ServerlessBase Blog
  • Optimizing Docker Image Size: Techniques and Tools

    A comprehensive guide to reducing Docker image size with practical techniques and tools for production deployments.

    Optimizing Docker Image Size: Techniques and Tools

    You've just pushed a Docker image to your registry, and it's 2GB. Your CI/CD pipeline takes 15 minutes to build it. Your deployment takes another 5 minutes to pull and extract. You're paying for unnecessary storage and bandwidth. This is a problem that affects every team building containerized applications.

    Docker image size optimization isn't just about saving disk space. Smaller images mean faster builds, faster deployments, lower storage costs, and better security profiles. Every megabyte you shave off translates to real operational improvements.

    Understanding Image Layers

    Docker images are built from layers, each representing a filesystem change. When you run docker build, each instruction in your Dockerfile creates a new layer. These layers are cached, which is why Docker builds are fast. But this caching behavior also means that every instruction adds to the final image size.

    # Example: A simple Dockerfile with multiple layers
    FROM node:18-alpine AS base
    WORKDIR /app
    COPY package*.json ./
    RUN npm ci --only=production
    COPY . .
    RUN npm run build

    The problem with this Dockerfile is that every COPY and RUN instruction creates a new layer. If you change a single file in your source code, Docker rebuilds all subsequent layers. This is efficient for development but can lead to unnecessarily large production images.

    Base Image Selection

    The single biggest factor in image size is your base image. A node:18 image weighs in at around 900MB, while node:18-alpine is only about 120MB. That's a 7x reduction with almost identical runtime behavior.

    # Large base image
    FROM node:18
    # Result: ~900MB image
     
    # Small base image
    FROM node:18-alpine
    # Result: ~120MB image

    Alpine Linux uses musl libc instead of glibc, which reduces size but can cause compatibility issues with some Node.js packages. If you encounter build failures with Alpine, try node:18-bullseye-slim instead.

    Multi-Stage Builds

    Multi-stage builds let you use different build stages for compilation and runtime, discarding build artifacts from the final image. This is one of the most effective techniques for reducing image size.

    # Stage 1: Build
    FROM node:18 AS builder
    WORKDIR /app
    COPY package*.json ./
    RUN npm ci
    COPY . .
    RUN npm run build
     
    # Stage 2: Production
    FROM node:18-alpine
    WORKDIR /app
    COPY --from=builder /app/dist ./dist
    COPY --from=builder /app/node_modules ./node_modules
    COPY --from=builder /app/package*.json ./
    CMD ["node", "dist/index.js"]

    The first stage builds your application, installing all dependencies including devDependencies. The second stage copies only what's needed for production: the compiled output, production dependencies, and package.json. The build stage is discarded, keeping the final image small.

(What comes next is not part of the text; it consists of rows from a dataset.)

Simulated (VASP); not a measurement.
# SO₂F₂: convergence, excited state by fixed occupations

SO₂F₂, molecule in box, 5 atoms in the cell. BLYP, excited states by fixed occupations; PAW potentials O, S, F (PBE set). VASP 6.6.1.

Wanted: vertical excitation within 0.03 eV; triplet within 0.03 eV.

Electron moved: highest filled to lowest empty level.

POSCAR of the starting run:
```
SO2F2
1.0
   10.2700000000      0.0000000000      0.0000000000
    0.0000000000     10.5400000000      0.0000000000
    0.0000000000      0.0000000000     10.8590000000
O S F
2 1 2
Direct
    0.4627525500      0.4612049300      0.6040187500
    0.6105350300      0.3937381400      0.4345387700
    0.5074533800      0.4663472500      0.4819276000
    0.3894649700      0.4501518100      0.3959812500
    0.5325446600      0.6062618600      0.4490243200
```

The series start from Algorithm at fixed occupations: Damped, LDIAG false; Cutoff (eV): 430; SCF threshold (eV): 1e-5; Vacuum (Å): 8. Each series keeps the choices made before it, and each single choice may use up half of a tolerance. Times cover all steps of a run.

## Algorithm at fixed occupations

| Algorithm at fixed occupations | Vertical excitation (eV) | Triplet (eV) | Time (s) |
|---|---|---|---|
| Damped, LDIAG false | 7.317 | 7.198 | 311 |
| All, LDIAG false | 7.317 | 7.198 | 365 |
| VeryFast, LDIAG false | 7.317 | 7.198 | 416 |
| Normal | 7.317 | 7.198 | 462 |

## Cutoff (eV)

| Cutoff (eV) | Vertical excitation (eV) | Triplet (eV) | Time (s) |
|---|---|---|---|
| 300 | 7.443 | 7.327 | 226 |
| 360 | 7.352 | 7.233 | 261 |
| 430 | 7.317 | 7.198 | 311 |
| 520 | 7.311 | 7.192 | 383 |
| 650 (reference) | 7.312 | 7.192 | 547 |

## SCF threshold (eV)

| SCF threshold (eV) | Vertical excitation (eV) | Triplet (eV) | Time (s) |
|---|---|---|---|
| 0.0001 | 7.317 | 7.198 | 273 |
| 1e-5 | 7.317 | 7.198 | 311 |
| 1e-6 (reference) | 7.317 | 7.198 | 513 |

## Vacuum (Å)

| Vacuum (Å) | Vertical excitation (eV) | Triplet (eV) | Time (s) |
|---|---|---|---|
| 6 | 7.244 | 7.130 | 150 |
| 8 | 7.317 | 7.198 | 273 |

    Removing Unnecessary Files

    You can explicitly remove files from your image using RUN rm -rf or .dockerignore to prevent them from being copied in the first place.

    # .dockerignore
    node_modules
    npm-debug.log
    .git
    .gitignore
    README.md
    *.md
    .env
    .env.*

    Common files to exclude:

    • Development dependencies
    • Documentation files
    • Git metadata
    • Test files
    • Environment files
    • Build artifacts (unless needed in final image)

    Using Build Arguments for Dependencies

    Instead of copying package.json and running npm install in every stage, use build arguments to pass dependency information.

    ARG NODE_ENV=production
    RUN if [ "$NODE_ENV" = "production" ]; then \
          npm ci --only=production; \
        else \
          npm install; \
        fi

    This ensures you only install production dependencies in your final image, reducing both size and attack surface.

    Leveraging BuildKit

    Docker BuildKit provides advanced caching and optimization features. Enable it in your Dockerfile with # syntax=docker/dockerfile:1.2 or set the environment variable.

    export DOCKER_BUILDKIT=1
    docker build -t myapp .

    BuildKit automatically optimizes layer caching and can detect when layers can be merged or skipped.

    Image Scanning and Analysis

    Before deploying, scan your images for vulnerabilities and analyze their size.

    # Scan for vulnerabilities
    trivy image myapp:latest
     
    # Analyze image size
    docker history myapp:latest
    docker images myapp:latest

    Tools like Trivy, Clair, and Snyk can identify security issues and help you understand what's taking up space in your images.

    Comparison of Optimization Techniques

    TechniqueSize ReductionComplexityBest For
    Alpine base images70-80%LowMost Node.js/Python apps
    Multi-stage builds50-70%MediumCompiled languages
    .dockerignore10-30%LowAll projects
    Build arguments5-15%LowProduction builds
    BuildKit5-10%LowAll projects

    Practical Walkthrough: Optimizing a Node.js Application

    Let's optimize a real-world Node.js application step by step.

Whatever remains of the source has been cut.